I’ve never quite become a ‘completist’ in any field, not one
of those fanatics who has developed the unruly compulsion to collect everything
by their favourite artist. I don’t leave a Thom Gunn item unbought if I can
help it, I’ll buy anything by The Magnetic Fields and catalogues of Maggi
Hambling’s work are snapped up from time to time but one can’t have everything
and I can’t see why one would want to. There lies yet another doorway into
madness.
Thus it is that it didn’t immediately occur to me to review
Sean O’Brien’s appearance on Radio 3’s Private Passions programme, the highbrow
Desert Island Discs. He’s been on the wireless before. But, why not. He is
among those artists who haven’t done much that there isn’t a copy of in this
house.
It is an interesting exercise to go through the anthology of
Desert Island Discs and see whose selections are closest to your own taste. It
isn’t always those that you might imagine. One of my biggest heroes, the
cricketer, Derek Randall, took The Sun Has Got His Hat On to his island with
seven other records that were not even as good as that. But music was obviously
not one of Derek’s main interests. He was a maverick middle order batsman. Oh,
yes, now I remember what it was we had in common.

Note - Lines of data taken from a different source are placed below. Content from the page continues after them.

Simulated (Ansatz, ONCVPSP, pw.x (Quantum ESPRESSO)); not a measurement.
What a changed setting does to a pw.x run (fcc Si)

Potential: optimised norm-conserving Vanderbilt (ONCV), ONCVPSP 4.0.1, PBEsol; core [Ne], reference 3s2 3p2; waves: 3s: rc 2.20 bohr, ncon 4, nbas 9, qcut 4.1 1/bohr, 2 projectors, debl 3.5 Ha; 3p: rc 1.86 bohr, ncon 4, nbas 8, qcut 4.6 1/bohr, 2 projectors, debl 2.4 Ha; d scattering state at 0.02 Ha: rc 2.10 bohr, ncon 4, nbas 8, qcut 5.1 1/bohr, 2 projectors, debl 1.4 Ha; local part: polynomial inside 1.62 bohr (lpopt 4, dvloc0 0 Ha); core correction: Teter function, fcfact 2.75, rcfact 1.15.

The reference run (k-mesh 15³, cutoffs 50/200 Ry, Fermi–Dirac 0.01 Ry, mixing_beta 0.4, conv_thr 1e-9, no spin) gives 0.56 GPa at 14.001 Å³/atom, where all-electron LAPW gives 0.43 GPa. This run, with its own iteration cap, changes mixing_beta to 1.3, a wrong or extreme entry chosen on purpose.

So, of Sean’s choices on this programme, it shouldn’t come
as much of a surprise that I have only one of them. Steve Reich’s Different
Trains. The ones I don’t have were by Vaughan Williams, Prokofiev, Lowell
George, Debussy, Johnny Mercer, Schubert and Joseph Kosma. A bit louder,
slightly funkier and more addled than the music that I count as my favourite.
It’s probably true to say that most men’s choice of music is more macho than
mine. If you haven’t seen August Kleinzahler’s book on Music, it is worth a
look and then I’ll rest my case.
It was an interview that exemplifies why Radio 3 is by far
the most essential of the radio, and even television, channels, though. Sean’s
explanation of his fascination with Debussy as being the musical equivalent of
symbolist poetry was useful as well as his comments that followed. The insight
into the glorious Damascean moment in an English lesson at school where Mr.
Grayson introduced the poetry of Eliot that made Sean a poet was moving even if
the conversion was more gradual for some of us others. It might not matter if
you fall in love in a moment or over a long time but it is a blessing as well
as a cross to bear to have the feeling is that ‘poet’ is what you must be, for
better or worse. But Sean’s idea that he gave up being a drummer in a band to
get ‘a proper job’ only made me wonder which job that was.
Danny Baker’s eight records on Desert Island Discs were
nothing like what he would seriously want to be stuck with indefinitely but
were chosen on a theme. When I pick such a selection for fun, I am relentlessly
highbrow and only then allow myself a couple of pop masterpieces because that
is genuinely what I think I would want. Sean’s remit here wasn’t quite that,
though, and so it isn’t a question of whether this is the music he would want
to live with. But it wouldn’t be so bad if it was. These weren’t choices chosen
for effect. They are entirely credible. The Steve Reich piece is a great art
piece. It’s just that, for me, it’s like the Rembrandt that is a great painting
but you wouldn’t have it on your wall. Sean eschews the temptation of
advertising an interest in Coltrane (if he even has one) and remains on the
interesting left of centre, the challenging borders of the mainstream, without
ever saying anything that makes you think he’s trying too hard or is actually a
fruitcake. That is as much as one can ask.